Basic questions about transfer learning with TAO Toolkit

Please provide the following information when requesting support.

• Hardware (T4/V100/Xavier/Nano/etc) GeForce RTX3050
• Network Type Mask_rcnn
• TLT Version

dockers: 
        nvidia/tao/tao-toolkit: 
                4.0.0-tf2.9.1: 
                        docker_registry: nvcr.io
                        tasks: 
                                1. classification_tf2
                                2. efficientdet_tf2
                4.0.0-tf1.15.5: 
                        docker_registry: nvcr.io
                        tasks: 
                                1. augment
                                2. bpnet
                                3. classification_tf1
                                4. detectnet_v2
                                5. dssd
                                6. emotionnet
                                7. efficientdet_tf1
                                8. faster_rcnn
                                9. fpenet
                                10. gazenet
                                11. gesturenet
                                12. heartratenet
                                13. lprnet
                                14. mask_rcnn
                                15. multitask_classification
                                16. retinanet
                                17. ssd
                                18. unet
                                19. yolo_v3
                                20. yolo_v4
                                21. yolo_v4_tiny
                                22. converter
                4.0.0-pyt: 
                        docker_registry: nvcr.io
                        tasks: 
                                1. action_recognition
                                2. deformable_detr
                                3. segformer
                                4. re_identification
                                5. pointpillars
                                6. pose_classification
                                7. n_gram
                                8. speech_to_text
                                9. speech_to_text_citrinet
                                10. speech_to_text_conformer
                                11. spectro_gen
                                12. vocoder
                                13. text_classification
                                14. question_answering
                                15. token_classification
                                16. intent_slot_classification
                                17. punctuation_and_capitalization
format_version: 2.0
toolkit_version: 4.0.0
published_date: 12/08/2022

• Training spec file

# https://docs.nvidia.com/tao/tao-toolkit/text/instance_segmentation/mask_rcnn.html#id6
seed: 123
use_amp: False
warmup_steps: 0
checkpoint: "/workspace/models/peoplesegnet_vtrainable_v2.1/peoplesegnet_resnet50.step-20000.tlt"
# https://catalog.ngc.nvidia.com/orgs/nvidia/teams/tao/models/pretrained_instance_segmentation
learning_rate_steps: "[60000, 80000, 100000]"
learning_rate_decay_levels: "[0.1, 0.02, 0.002]"
total_steps: 5000
train_batch_size: 2
eval_batch_size: 4
num_steps_per_eval: 1000
momentum: 0.9
l2_weight_decay: 0.0001
l1_weight_decay: 0.0
warmup_learning_rate: 0.0001
init_learning_rate: 0.02
num_examples_per_epoch: 10

data_config{
        image_size: "(576, 960)"
        augment_input_data: True
        eval_samples: 100
        training_file_pattern: "/workspace/data/tfrecords/annotations*.tfrecord"
        validation_file_pattern: "/workspace/data/tfrecords/annotations*.tfrecord"
        val_json_file: "/workspace/data/annotations.json"

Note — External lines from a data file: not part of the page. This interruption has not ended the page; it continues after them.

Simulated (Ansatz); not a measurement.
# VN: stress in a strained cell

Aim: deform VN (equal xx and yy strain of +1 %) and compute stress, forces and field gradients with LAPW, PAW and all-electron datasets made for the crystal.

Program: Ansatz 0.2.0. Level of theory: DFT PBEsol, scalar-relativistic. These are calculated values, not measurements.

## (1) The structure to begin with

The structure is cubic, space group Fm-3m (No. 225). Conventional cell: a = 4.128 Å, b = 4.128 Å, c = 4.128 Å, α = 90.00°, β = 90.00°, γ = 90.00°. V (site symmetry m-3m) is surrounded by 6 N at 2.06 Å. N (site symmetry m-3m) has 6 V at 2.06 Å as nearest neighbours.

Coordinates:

        # dataset specific parameters
        num_classes: 2
        skip_crowd_during_training: True
        max_num_instances: 200
}
# Copied from PeopleSegNet Catalog
# https://catalog.ngc.nvidia.com/orgs/nvidia/teams/tao/models/peoplesegnet
maskrcnn_config {
  nlayers: 50
  arch: "resnet"
  gt_mask_size: 112
  freeze_blocks: "[0]"
  freeze_bn: True
  # Region Proposal Network
  rpn_positive_overlap: 0.7
  rpn_negative_overlap: 0.3
  rpn_batch_size_per_im: 256
  rpn_fg_fraction: 0.5
  rpn_min_size: 0.

  # Proposal layer.
  batch_size_per_im: 512
  fg_fraction: 0.25
  fg_thresh: 0.5
  bg_thresh_hi: 0.5
  bg_thresh_lo: 0.

  # Faster-RCNN heads.
  fast_rcnn_mlp_head_dim: 1024
  bbox_reg_weights: "(10., 10., 5., 5.)"

  # Mask-RCNN heads.
  include_mask: True
  mrcnn_resolution: 28

  # training
  train_rpn_pre_nms_topn: 2000
  train_rpn_post_nms_topn: 1000
  train_rpn_nms_threshold: 0.7

  # evaluation
  test_detections_per_image: 100
  test_nms: 0.5
  test_rpn_pre_nms_topn: 1000
  test_rpn_post_nms_topn: 1000
  test_rpn_nms_thresh: 0.7

  # model architecture
  min_level: 2
  max_level: 6
  num_scales: 1
  aspect_ratios: "[(1.0, 1.0), (1.4, 0.7), (0.7, 1.4)]"
  anchor_scale: 8

  # localization loss
  rpn_box_loss_weight: 1.0
  fast_rcnn_box_loss_weight: 1.0
  mrcnn_weight_loss_mask: 1.0
}

Hello.

I’m making my own custom model by using TAO Toolkit.
I’d like to create my model based on PeopleSegNet which is mask_rcnn model.

Though I was able to run my first training, i have some quesionts on TAO Toolkit.

Here’s what I’ve done by now.

  1. Masking my dataset pictures with labelme. Currently I only have 10 pics.
  2. Convert annotation files to tfrecords.
  3. Create model spec file.

And my questions are

  1. Do i need to prepare different pics for traning and validation? I’m using same TRRecords for both training and validation right now.
  2. How should i decide total_steps, train_batch_size and eval_batch_size in model spec file? I read docs but didn’t understand.
  3. Basically, how many times do i train model? (After my first traing, the model was able to mask dataset pics correctly. I’ve not tested the model with other pics yet.)

I was previously working on Jetson devices, therefore I know some basic knowleges on model deployment. However, I’m new to this model training field.

Best regards

  1. It is ok to set the same tfreocrds for training and validation.
  2. Refer to MaskRCNN — TAO Toolkit 4.0 documentation

The num_examples_per_epoch parameter must be specified, and either num_epochs or total_steps should be specified. If both are set, total_steps will be overwritten by num_epochs * num_examples_per_epoch / train_batch_size

eval_batch_size is the the batch size during validation or evaluation.

  1. If you mean the how long it is needed for training, it is hard to say because it depends on training images, training class, pretrained-model, etc.